China is expected to raise the academic background threshold for teachers to improve the country's education quality, a draft amendment said on Nov 29.
The draft amendment of the Teacher's Law, which was released by the Ministry of Education, is soliciting public opinion through Dec 20.
The draft stipulated kindergarten teachers should at least obtain degrees from higher vocational schools, rather than the secondary vocational school requirement of the current law, which came into effect in 1994.
The draft raised academic requirements for primary school teachers from secondary vocational school degrees to bachelor's degrees. For middle school teachers, the requirement was raised from high vocational school degrees to bachelor's degrees.
The academic requirement for teachers at higher education institutions is raised to master's degrees from bachelor's degrees.
The draft also asked county-level education authorities to arrange rotation of teachers at compulsory education schools to ensure balanced education development.

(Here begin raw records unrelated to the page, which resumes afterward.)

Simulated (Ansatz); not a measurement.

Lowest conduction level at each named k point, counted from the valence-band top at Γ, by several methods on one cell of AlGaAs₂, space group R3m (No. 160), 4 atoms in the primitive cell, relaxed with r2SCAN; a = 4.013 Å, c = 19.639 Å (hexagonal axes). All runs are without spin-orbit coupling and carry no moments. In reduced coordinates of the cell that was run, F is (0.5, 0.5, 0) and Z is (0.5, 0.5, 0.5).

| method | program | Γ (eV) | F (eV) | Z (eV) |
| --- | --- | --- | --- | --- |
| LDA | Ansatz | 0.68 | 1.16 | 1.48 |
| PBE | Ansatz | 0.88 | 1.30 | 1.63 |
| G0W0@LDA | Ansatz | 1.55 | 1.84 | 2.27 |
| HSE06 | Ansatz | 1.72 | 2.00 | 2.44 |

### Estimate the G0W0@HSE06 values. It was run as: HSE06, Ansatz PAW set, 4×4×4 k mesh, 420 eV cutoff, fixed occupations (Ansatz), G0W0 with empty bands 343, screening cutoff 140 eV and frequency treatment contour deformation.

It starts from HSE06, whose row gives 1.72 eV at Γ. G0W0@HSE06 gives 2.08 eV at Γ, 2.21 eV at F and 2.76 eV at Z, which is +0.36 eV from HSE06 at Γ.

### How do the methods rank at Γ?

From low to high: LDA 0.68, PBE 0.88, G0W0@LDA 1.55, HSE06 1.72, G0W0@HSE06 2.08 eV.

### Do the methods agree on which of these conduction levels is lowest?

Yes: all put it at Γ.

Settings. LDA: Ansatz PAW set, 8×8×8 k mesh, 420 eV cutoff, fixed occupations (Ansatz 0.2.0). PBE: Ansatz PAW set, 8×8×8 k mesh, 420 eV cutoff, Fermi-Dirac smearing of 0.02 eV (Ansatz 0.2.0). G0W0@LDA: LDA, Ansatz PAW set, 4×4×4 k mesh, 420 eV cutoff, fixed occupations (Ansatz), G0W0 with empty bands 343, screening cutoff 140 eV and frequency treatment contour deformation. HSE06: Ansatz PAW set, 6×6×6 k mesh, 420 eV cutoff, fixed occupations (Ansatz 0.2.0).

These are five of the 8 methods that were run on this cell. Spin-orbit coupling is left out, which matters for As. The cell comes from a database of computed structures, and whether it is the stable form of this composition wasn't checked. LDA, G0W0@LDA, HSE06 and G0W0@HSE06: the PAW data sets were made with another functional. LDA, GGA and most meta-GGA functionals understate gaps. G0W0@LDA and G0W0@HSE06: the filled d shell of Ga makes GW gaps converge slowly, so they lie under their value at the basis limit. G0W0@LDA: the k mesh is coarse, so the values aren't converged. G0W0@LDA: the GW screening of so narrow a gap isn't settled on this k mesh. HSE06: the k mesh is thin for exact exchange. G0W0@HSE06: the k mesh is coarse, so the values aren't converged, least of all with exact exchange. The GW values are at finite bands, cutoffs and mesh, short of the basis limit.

Teachers should not make public comments that violate the Constitution or harm the reputation of the Party and the country. They should not exploit their position to seek profits, coerce or induce students to take paid tutoring courses from them, or engage in sexual relationships with students, the draft said.
Teachers who engage in this behavior should be fired and have their teaching credentials revoked, and they are forbidden to apply for teaching credentials for five years, the draft said, adding those with serious violations should be banned from teaching for life.